And it really was. It makes me smile.
Serge & Carly
Because setting the routine to the same song last week wasn’t enough of a coincidence, guess who Serge’s best friends are? Max and Val Chmerkovskiy of Dancing With The Stars. Get out of town! We have actual video footage of them playing pool and videogames together. Damn. Carly was on the gold medal winning dance team at ASU. Don’t call her a cheerleader, Serge warns. (I assume that’s Arizona State University?)

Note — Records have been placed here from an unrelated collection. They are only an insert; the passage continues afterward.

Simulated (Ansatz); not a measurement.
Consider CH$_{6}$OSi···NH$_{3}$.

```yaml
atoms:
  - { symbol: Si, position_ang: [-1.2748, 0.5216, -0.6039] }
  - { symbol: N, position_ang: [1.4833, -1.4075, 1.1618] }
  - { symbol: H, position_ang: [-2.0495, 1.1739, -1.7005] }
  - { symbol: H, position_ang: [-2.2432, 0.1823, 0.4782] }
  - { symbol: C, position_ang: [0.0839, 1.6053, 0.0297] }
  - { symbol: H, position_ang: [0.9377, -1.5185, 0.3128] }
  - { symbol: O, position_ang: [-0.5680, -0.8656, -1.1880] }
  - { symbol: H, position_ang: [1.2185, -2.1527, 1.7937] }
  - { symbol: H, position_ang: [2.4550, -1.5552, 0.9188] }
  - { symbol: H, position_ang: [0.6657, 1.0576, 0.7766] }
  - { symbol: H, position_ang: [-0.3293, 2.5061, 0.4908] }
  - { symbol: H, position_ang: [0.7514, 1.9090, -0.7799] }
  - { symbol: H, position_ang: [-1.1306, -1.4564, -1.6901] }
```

This week, they’ve drawn a Luther Brown hip hop; the man himself chuckles wickedly as he explains his plan for the two to be skeleton people. Carly’s a beast, he tells us, surprised and impressed; Serge, not so much. The dance is set to the very creepy sounding “Senile” by Young Money, featuring (are you ready for it?) Tyga, Nikki Minaj and Lil’ Wayne, and the dancers are wearing – well. Face paint to look like skeletons, first, and then a black body suit with a gold skeleton on it for Carly, and black sweats featuring the same bones for Serge (only on his, the pelvis appears on the sweatshirt so he’s got hips in his stomach).
And while last week’s hip hop was just okay, this one really sparkles. I love their boney movement, the intense creepiness of Serge’s stare, the way their limbs swing, arms hanging from their shoulders. There’s one section particularly where they crouch down and rotate their arms and backs that looks totally like you’d imagine a re-animated skeleton. It’s awesome. Awesome. Carly does particularly kick butt – she’s in the front in a lot of sections – but Serge holds his own ably.
When she glides over to get them, Cat starts quoting Michael Jackson’s “Thriller,” which I love. (I love “Thriller,” and I love that she quoted it, in case you were wondering.) The routine presents Nigel with a bit of a conundrum; will people get it? Will they understand how hard it was, will they vote? I can’t help thinking that this comment – which sounds like criticism and has the audience up in arms – is a sort of a backwards favor, an reverse psychology attempt to get the audience to prove they do get it by voting. I’m not sure we really needed the extra push, Nigel; this was far more interesting than Luther’s routine from last week.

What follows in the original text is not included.